Take it to eleven with two factor authentication (2FA)

In a prior post, I talked about how your need to up your game in terms of managing and protecting your passwords. In this post, we will talk about the next step in protecting yourself online through two-factor authentication (sometimes referred to as 2FA).

I’m not going to dance around this issue – in addition to a solid password management strategy, you really should be using two-factor authentication whenever possible. This essentially means that in order to access a resource (such as your email or a website) the "first" line of authentication is a password, and an additional and unrelated method is the "second" form of authentication.

Key takeaway: some protection, any protection, using 2FA is better than no protection. In many cases, you won't be able to decide which version of 2FA to use. 

Some common examples of 2FA include, in roughly ascending order of security:

  • Security questions (example: what was your high school mascot?).
  • Sending an email to you with a one-time use code. 
  • Send a text message to your cell phone with a one-time use code. 
  • A code generator application.

The security question method has been around for several years. The weakness of this system is that there are a limited number of questions in the world. These types of questions are prone to “social engineering”. For example, “what was your high school mascot?” adds a false sense of security given that this information can be reverse-engineered for most people with a profile on LinkedIn, Facebook, or other social networking sites. In addition, if you have a unique question and answer combinations that you use, and those become compromised, you are vulnerable and may not even realize it. One idea that a friend of mine employs is to use fake personal data, including his birth date, where he went to school, and a whole host of fake questions and answers. He has a good time celebrating his "fake birthday" every year, but I'm honestly not sure how he keeps track of all that fake information.

The email method has numerous weaknesses, including but not limited to the fact that email is itself fairly insecure. Many hacks start with taking over an email account and then doing password resets on websites the bad guys want to break into. If you lose control of your email account, it can be a chaotic process to get control back.

The use of text messages sent to your cell phone has become a popular means of 2FA. While this is a huge improvement over no 2FA at all, know that there are still risks associated with this method. Cell phone accounts have a number of vulnerabilities, the most serious of which is called a “cellphone hijack”. In this scenario, someone uses social engineering to take over your cell phone, and then uses 2FA to access your accounts.

The most secure and widely used method of 2FA is an application that is tied to your identity and then generates a unique and frequently changing number. This is sometimes in the form of a small device you carry with you; companies like RSA SecureID and Symantec VIP Access have been providing this service to corporations for years. This is sometimes in the form of a proprietary application that is tied only to that one service – for example, Yahoo!, Gmail, and Salesforce all have authentication applications tied directly to their service. There are also multipurpose applications that will enable you to use 2FA across a wide spectrum of services. Two of the most widely used examples of this are Google Authenticator and Authy (there are numerous others). The basic premise is that a unique code is generated (and constantly recycled) that is unique to you and your device. It is much harder to hijack this type of 2FA.

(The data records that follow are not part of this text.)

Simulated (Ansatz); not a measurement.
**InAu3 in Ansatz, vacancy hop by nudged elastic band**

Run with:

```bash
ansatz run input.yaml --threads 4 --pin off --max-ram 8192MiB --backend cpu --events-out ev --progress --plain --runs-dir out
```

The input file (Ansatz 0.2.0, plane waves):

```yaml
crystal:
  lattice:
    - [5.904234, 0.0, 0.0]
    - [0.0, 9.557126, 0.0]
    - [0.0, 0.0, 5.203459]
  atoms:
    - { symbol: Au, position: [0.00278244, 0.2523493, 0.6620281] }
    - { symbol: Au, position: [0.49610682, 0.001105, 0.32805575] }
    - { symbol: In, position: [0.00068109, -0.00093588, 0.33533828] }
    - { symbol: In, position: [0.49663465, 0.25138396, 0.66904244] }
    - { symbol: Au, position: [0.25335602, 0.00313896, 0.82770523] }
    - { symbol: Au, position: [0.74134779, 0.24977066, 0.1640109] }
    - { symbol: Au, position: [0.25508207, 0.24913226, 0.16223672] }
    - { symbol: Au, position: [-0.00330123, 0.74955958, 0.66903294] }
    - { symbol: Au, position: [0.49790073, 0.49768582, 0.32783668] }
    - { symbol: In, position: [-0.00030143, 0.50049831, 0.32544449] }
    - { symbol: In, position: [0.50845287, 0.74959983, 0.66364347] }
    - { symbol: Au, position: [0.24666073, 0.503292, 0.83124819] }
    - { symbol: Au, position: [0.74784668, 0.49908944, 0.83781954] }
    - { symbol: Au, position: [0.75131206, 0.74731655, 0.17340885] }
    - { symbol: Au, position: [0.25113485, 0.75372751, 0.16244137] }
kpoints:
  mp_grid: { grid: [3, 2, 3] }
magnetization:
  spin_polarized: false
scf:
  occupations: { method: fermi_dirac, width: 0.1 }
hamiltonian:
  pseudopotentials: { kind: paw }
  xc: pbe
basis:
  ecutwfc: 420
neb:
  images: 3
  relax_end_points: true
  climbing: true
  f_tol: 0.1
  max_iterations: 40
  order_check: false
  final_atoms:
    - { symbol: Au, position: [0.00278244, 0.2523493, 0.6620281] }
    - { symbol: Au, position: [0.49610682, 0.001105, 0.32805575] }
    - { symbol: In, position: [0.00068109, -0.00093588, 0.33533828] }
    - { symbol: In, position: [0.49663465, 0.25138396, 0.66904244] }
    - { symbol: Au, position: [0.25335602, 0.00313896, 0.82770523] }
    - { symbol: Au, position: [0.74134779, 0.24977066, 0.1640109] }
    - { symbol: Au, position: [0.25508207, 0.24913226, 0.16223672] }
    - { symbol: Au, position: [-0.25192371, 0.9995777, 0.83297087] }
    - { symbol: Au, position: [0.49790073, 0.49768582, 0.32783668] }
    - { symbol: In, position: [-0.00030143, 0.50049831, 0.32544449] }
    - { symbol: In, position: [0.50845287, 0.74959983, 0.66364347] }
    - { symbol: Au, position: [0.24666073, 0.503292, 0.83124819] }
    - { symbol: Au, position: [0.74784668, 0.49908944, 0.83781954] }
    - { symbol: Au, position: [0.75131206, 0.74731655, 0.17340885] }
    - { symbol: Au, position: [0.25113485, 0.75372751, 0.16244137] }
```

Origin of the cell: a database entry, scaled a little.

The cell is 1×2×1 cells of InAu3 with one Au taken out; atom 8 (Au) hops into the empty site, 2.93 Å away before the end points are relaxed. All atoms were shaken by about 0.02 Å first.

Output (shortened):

There is a 1984 movie called “This Is Spinal Tap”. It was one of the first “spoof documentaries”, and chronicled a hard rock band. There is a memorable scene in which one of the lead characters discusses the amplifiers that they use, which have a unique feature: volume nobs that go to 11 instead of the normal 10.

I realize that it is a goofy clip, from a goofy movie, and may seem inappropriate for a very serious topic. What I'm hoping is that the reference is just memorable enough to drive home this one idea: it is time for you to up the level of your online security. It is time to take it to eleven with 2FA.